I've been running a simulation for a while starting at 2^(2^8) checking for Fermat possible primes base 2. So far it's listed about 1 in 180 numbers as possible primes. By the prime number theorem, I believe you would expect about 1 in 177 numbers as actual primes at this range, so odds are it is reporting few if any actual Pseudo-primes.
I could start to run a full prime certification on these but a) That's going to take quite a while, currently odds are nearly all of these numbers are prime so there will be next to no fast rejections and b) that isn't going to help estimate at other ranges - such as 2^2^16, which I am currently more interested in, but is prohibitively expensive for me to search at to any degree of statistical usefulness.
Note, I am not looking for, "for a particular N what is provable maximum probability of K being a Fermat liar (if N is not Carmichael)" which is what searching really wants to show me, but rather more: "for a particular K, roughly how many integers in the range N to M should we expect K to be a Fermat liar for, for large N,M".
Edit1: I left the simulation running overnight, and after 50M tests it has converged to roughly 177.34 as the gap between found primes as opposed to a gap of 177.44 indicated by the prime number theorem, so virtually all of the possible primes are actually prime and 2 is going to be a Fermat Liar for this range with very very low probability (as it is not a liar for most of the potential primes, and obviously a liar for none of the rejected numbers). I guess the next step for me is actually running some primality proofs to get some exact numbers.
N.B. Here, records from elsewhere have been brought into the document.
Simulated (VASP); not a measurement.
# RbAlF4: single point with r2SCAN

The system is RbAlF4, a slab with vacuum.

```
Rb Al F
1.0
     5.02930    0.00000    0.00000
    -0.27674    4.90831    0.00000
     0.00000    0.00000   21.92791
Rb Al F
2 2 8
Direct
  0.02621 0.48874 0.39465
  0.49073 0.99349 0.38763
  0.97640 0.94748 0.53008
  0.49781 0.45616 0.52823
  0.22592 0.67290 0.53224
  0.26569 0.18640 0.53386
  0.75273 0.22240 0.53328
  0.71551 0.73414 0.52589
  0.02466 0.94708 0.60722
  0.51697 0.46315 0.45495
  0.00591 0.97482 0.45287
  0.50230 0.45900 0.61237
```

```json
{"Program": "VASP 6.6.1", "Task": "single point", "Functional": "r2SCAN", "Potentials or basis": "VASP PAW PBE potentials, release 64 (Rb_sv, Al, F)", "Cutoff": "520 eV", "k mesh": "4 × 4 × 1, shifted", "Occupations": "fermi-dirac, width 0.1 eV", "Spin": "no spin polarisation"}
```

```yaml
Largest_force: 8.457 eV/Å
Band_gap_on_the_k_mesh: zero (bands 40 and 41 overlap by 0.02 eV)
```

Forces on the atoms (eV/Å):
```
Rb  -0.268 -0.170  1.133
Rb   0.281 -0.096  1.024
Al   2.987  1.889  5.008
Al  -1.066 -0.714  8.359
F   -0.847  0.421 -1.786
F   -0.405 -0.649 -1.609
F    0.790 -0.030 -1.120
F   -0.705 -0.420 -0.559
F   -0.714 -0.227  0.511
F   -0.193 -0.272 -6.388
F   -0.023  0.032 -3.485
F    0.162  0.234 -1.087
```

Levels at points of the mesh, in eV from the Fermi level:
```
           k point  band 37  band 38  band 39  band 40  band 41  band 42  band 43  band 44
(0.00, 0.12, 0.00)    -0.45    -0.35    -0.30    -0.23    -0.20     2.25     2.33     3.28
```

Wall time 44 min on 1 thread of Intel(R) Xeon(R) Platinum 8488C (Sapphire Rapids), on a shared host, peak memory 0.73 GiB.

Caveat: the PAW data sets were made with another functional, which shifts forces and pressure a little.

Edit2: Testing against 11 bases in the strong pseudoprime test (should be enough to expect not much more than 1 false positive in ~4M primes in the worst case) run against the first 200K possible primes found, and only the second number in the range (2^2^8+1) was both flagged as a probable prime but did not pass all 11 rounds. This suggest (but does not prove) Fermat Liars are vanishingly rare as N gets large, save for numbers of some special form.